Well, wireless carrier AT&T didn’t waste any time rolling out new “features” that take advantage of the downfall of net neutrality. The company has announced plans to expand its “sponsored data” program to its prepaid wireless customers.
This program offers content companies the option to “sponsor” their data so it doesn’t count against the customers’ data caps. If you’re wondering, this is under the definition of “paid fast lanes” that wireless carriers have been boasting about.
As of right now, AT&T only has three services covered under its sponsored data program: DirecTV, UVerse, and Fullscreen. What’s more interesting is that those three video services are owned by AT&T. “Now your plan includes sponsored data. This means, for example, that customers who have DirecTV or U-verse TV can now stream movies and shows … without it counting against their plan data,” AT&T told customers in a text message sent yesterday.

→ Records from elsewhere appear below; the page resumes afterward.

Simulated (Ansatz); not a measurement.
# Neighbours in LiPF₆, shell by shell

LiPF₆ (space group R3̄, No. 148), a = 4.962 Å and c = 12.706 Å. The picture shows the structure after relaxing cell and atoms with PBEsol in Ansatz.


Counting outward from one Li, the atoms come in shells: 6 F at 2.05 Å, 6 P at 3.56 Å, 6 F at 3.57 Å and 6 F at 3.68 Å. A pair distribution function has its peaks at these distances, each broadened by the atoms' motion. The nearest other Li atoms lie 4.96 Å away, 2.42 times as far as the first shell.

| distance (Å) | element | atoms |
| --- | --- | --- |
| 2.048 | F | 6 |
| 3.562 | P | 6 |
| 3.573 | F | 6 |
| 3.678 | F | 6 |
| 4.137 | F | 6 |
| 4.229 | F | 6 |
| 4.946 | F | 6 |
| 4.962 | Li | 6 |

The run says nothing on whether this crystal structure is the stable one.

This move by AT&T isn’t all that surprising given that it was persuading consumers that the FCC’s net neutrality repeal won’t be the end of a free and open internet. “AT&T intends to operate its network the same way AT&T operates its network today: in an open and transparent manner. We will not block websites, we will not throttle or degrade internet traffic based on content, and we will not unfairly discriminate in our treatment of internet traffic,” executive Bob Quinn said at the time.